It's time to put the old, underachieving England behind - this is a new Three Lions

It's time to put the old, underachieving England behind - this is a new Three Lions

Published Jun. 16, 2016 2:57 p.m. ET

For the first time ever at a major tournament, England won a match they trailed at halftime. Gareth Bale's first half tally was canceled out by Jamie Vardy and Daniel Sturridge goals that have almost assuredly booked the Three Lions' place in the knockout stages. And with that, the old, self-defeating England, was gone.

It was quite the change from the England we saw in their tournament opener, bossing Russia for most of the match and going ahead 1-0 before conceding in stoppage time and having to settle for a disappointing draw. Even when they were smooth, creative and skillful on the ball, brilliant through the midfield and all-around excellent, they still managed to capitulate. It was the England we all knew and expected to see. The old, self-defeating England.

Two matches into the Euros, England have been both full England and anti-England. So what's the real England?

To find the real England, you probably have to ignore history. As bizarre as that sounds -- and as much as that becomes a real cramp on getting the jokes out -- it's hard to call this England team like the England teams of the past.

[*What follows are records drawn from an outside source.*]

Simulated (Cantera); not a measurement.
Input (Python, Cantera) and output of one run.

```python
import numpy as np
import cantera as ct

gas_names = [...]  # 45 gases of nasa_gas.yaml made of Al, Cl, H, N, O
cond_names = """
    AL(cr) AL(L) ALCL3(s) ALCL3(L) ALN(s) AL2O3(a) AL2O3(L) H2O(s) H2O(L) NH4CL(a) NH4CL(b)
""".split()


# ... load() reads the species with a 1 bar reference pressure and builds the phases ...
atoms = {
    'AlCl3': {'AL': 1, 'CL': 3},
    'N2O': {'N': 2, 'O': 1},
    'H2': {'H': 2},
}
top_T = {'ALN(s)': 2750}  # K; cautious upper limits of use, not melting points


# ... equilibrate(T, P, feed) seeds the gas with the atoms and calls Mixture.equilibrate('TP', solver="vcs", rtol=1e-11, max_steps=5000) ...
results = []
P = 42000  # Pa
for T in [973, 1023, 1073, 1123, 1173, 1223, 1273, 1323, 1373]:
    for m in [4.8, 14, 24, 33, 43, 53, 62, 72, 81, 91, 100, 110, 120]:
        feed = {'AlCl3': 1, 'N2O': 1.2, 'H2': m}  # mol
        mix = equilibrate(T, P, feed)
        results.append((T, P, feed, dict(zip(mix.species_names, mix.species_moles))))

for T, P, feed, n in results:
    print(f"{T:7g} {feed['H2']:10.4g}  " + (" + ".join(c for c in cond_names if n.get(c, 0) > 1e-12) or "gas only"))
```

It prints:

The Three Lions have real quality through the middle of the pitch with an overabundance of skill in both the midfield and at forward. Whereas England traditionally rely on physicality, grit, rigidity and organization, this team has creativity, versatility and are capable of interchange that causes opponents hell.

More than what they can do on the pitch, though, this team is different because of who they are. The Three Lions are extraordinarily young, with seven starters 26 years old or younger. Nine players on the roster got their first cap in the last two years.

It's hard to imagine the likes of Dele Alli, Jamie Vardy, Harry Kane, Danny Rose or Eric Dier being affected much by David Beckham's red card, missed penalties or the Hand of God. They were children or not even born when England bottled it on the grandest of stages and have already shown at the club level, with Tottenham and Leicester, that they can overcome the narrative and outside beliefs of constant imminent failure. The mentality and propensity for collapsing under pressure that has so long defined England is irrelevant to too many of these players. And then there's the fact that, well beyond just the younger players, they are much more talented than almost every England team of the last several decades.

There are still flaws in the squad and, while the team looks plenty capable of getting out of their own way, Roy Hodgson may not be. Starting Wayne Rooney entirely because he is Wayne Rooney is peak England and a throwback to the old mentality that has tripped the Three Lions up before. So is the belief that they need to play with width, pumping the ball out wide to fullbacks for crosses, only for them to fail repeatedly.

Maybe finally seeing beautiful central interchange lead to a winning goal will change Hodgson's mind and make him embrace this new England. Then they could very well challenge for the championship, or at the very least find their way into the semifinals.

But it's that focus on the new England that matters. Because this is a new England, no matter how much we want to harp on the failures of the Three Lions in the past. It's been the way of international tournament life for so long that it's hard to throw away, but it's time to do so. At least with this team.

If this was the same ol' England, they wouldn't have beaten Wales. They would have turned their dominant play over Russia into a draw and then followed it up with another disappointing result against Gareth Bale and Co. But despite their struggles on Thursday putting them behind at the half, a situation they had never gone on to win from before -- their overabundance of talent, persistence and continued pressure paid off to just about wrap up a place in the knockout stages with a match to spare.

England could be great. They could falter. They may win the Euros or they may go out in the Round of 16. Any number of things could happen, but however things play out, it won't be because of what happened to England in the past. This is a new England, set on succeeding or failing all on their own, in their very own way.